If so, then would it be correct to take the gradient of this expression of $\hat{q}(S,A,w)$ with respect to the weights of the network
Yes, your expression for $\hat{q}(S,A,w)$ looks correct for your network, and can be differentiated.
and plug into into the following update equation for back propagation?
Not clear what you intend. If you already have the gradient $\nabla\hat{q}(S,A,w)$ then you have already performed backpropagation from the current output value to all weights. The additional factor of $[R + \gamma \hat{q}(S',A',w) - \hat{q}(S,A,w)]$ is effectively the gradient of the MSE cost function w.r.t. the current output that needs to be multiplied in so that the backprop starts from the MSE loss.
The equations given in Sutton&Barto are not that easy to apply when you already have a neural network library that has everything defined around supervised learning.
You may find it easier to calculate a target value for the whole action value vector and use your library's definitions of loss functions and update steps. That would go something like this:
- Set the loss function of the neural network to MSE.
- Set the optimisation method to SGD (although you now have the option of using others e.g. Adam, momentum, mini-batches etc)
- Calculate $\begin{bmatrix}
\hat{q}(S,a_1,w) & \hat{q}(S,a_2,w) & \hat{q}(S,a_3,w)
\end{bmatrix}$ forward using the neural network.
- Calculate the TD target $G = R + \gamma \hat{q}(S',A',w)$
- Substitute the target value into the forward matrix e.g. $\begin{bmatrix}
\hat{q}(S,a_1,w) & \hat{q}(S,a_2,w) & G
\end{bmatrix}$ assuming it was action 3 that the agent took.
- Use the adjusted forward matrix as the SGD training value.

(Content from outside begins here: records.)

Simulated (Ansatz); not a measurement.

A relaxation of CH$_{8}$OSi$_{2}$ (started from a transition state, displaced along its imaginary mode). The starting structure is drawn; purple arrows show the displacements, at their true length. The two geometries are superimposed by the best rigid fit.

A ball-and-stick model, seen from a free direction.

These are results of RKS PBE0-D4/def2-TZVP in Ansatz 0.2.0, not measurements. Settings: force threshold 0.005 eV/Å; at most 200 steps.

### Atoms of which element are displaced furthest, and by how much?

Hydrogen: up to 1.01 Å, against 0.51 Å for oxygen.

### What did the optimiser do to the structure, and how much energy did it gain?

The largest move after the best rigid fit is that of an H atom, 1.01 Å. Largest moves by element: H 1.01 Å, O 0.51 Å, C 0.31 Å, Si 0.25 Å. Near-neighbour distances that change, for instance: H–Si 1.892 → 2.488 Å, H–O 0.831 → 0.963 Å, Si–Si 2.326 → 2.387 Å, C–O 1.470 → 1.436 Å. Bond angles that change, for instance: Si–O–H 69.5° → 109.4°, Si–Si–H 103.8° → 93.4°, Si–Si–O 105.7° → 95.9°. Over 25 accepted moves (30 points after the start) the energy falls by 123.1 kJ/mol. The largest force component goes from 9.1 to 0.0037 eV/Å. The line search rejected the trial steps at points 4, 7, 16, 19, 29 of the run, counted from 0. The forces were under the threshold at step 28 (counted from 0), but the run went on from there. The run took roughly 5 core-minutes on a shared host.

This will automatically provide a gradient 0 associated with actions that were not taken, and is effectively the same update as per Sutton&Barto, but using the NN library as-is without trying to tweak the gradient calculations directly.
If you are using a library like PyTorch, then it is definitely possible to calculate the pure gradient of the selected action as you are attempting. However, you may find yourself in more familiar and supported territory if you re-frame the updates as supervised learning as suggested above.
I suggest one of the first things you try if this does not converge is to batch up the updates and only perform them every e.g. 100 steps. Again, this is possible using the S&B update rule, and something like PyTorch, but things will be easier if you go with the grain and re-frame the updates as supervised learning "inside" the RL mechanism.
I am not sure how well SARSA will cope with Lunar Lander. I have solved it using DQN, which is similar, but has the advantage of re-using older off-policy experience, sampling from it randomly, which SARSA cannot do. To correct for SARSA's weakness there, you may need quite large batches to avoid too much correlation between experience. A common pattern with "Deep SARSA" is to sample multiple environments at once under the current policy, to build a large batch (you see this in A2C and other on-policy policy gradient methods too).